Zimbabwe Situation

Let’s learn to love Mudede, ZEC boss

via Let’s learn to love Mudede, ZEC boss – NewZimbabwe 9 April 2015 by Nkosana Dlamini

ZIMBABWE Electoral Commission (ZEC) chair Rita Makarau has said it is nearly impossible to completely discard controversial Registrar General Tobaiwa Mudede’s hand in the registration of voters.

This is despite the country’s new constitution reposing the responsibilities to do with all electoral processes firmly in the hands of ZEC.

But in an interview with a local radio station on Thursday, Makarau said Zimbabweans must learn to live with the reality of Mudede playing a part in the country’s electoral processes.

Makarau said Mudede and his office were an indispensable factor in the electoral systems as they were the sole authority charged with the capture, storage, issuing out and authentication of potential voters’ identities.

“We (ZEC) don’t generate any document that grants citizenship; we don’t have that mandate. So we will have to rely on the authority that is mandated to do that,” she said.

Mudede, a known Zanu PF sympathiser, has been accused of both tinkering with the voter’s roll in the ruling party’s favour and holding it away from President Robert Mugabe’s opponents.

The country’s opposition and civic groups claim Mudede has been played a key role in manipulating election outcomes for the benefit of Mugabe and Zanu PF.

The new constitution says ZEC is now fully in charge of both registration and the voter’s roll.

The electoral body since started conducting a pilot registration process of voters in recent by-elections in keeping with its mandate as the sole administrator of the country’s plebiscites.
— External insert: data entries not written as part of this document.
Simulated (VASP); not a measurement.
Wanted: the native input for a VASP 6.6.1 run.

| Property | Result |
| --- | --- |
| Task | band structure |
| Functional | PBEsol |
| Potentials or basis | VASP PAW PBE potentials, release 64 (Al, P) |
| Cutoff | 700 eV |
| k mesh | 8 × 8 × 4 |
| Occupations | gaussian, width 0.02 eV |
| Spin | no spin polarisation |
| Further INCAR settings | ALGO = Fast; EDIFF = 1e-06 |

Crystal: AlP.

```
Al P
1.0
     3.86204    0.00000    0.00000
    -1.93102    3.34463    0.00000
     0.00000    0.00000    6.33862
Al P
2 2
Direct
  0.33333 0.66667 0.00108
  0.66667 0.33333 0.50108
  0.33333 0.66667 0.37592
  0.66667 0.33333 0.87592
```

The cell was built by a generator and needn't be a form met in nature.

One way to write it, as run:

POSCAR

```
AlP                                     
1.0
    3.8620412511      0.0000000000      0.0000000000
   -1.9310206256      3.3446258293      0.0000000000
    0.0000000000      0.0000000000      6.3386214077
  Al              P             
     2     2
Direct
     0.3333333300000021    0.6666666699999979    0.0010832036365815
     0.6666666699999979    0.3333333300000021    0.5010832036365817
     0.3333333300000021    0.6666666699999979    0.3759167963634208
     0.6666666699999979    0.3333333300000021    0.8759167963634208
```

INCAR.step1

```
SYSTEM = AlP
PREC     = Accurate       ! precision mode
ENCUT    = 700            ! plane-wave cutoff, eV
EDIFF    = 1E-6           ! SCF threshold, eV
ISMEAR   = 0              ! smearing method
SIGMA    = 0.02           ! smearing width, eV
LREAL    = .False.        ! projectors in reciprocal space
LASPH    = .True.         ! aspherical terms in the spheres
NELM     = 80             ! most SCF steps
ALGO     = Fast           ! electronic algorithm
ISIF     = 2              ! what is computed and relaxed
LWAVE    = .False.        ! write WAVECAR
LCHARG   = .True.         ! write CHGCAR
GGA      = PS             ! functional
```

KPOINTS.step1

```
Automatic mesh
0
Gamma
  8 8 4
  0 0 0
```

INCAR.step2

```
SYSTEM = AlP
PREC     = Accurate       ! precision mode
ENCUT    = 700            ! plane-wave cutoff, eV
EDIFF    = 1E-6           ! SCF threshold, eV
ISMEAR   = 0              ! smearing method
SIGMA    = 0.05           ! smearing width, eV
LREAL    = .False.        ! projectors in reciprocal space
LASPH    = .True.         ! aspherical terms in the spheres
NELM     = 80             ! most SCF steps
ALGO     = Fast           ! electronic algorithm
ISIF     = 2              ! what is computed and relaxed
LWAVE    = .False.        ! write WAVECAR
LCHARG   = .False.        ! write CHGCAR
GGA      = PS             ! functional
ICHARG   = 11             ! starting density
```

It has emerged however that Mudede was still reluctant to hand over the equipment and data base for ZEC to fully discharge its functions.

In the ensuing debacle, Makarau’s claims her office is chained to Mudede’s on such matters has not helped the situation.

“We cannot divorce from the civil registry no matter how far away we want go away,” she said, adding that the public needed to be educated on Mudede’s roles.

“It will be a question of educating the public and say sometimes we run away from shadows.

“In maintaining a voter’s roll, we will want to have a voter’s roll made up of Zimbabweans; who is a Zimbabwean, who holds Zimbabwean citizenship. There is no other way for us of knowing other than referring to Mudede’s office.

“…If those who want us to divorce ourselves from office yavaMudede were to come up with another scientific way of telling us how to select Zimbabweans who are above the age of 18, we will welcome that.”

Makarau admitted the country’s electoral processes were irretrievably soiled by Mudede’s continued presence saying this needed to be addressed.

She however, urged Mudede’s restive critics to credit him for continuously producing general identity documents that have not attracted any controversy around their genuineness.

She said all Zimbabweans rely on IDs issued by the controversial registrar in writing examinations, doing other civic duties and making commercial transactions.

“…I have not heard many complaints about the integrity of that document in those other transactions now all of a sudden when it comes elections we have issues, the issue is not with the issue is now our confidence in the machinery that runs elections and l think that is what we have to address that we have to address with Mudede’s office.”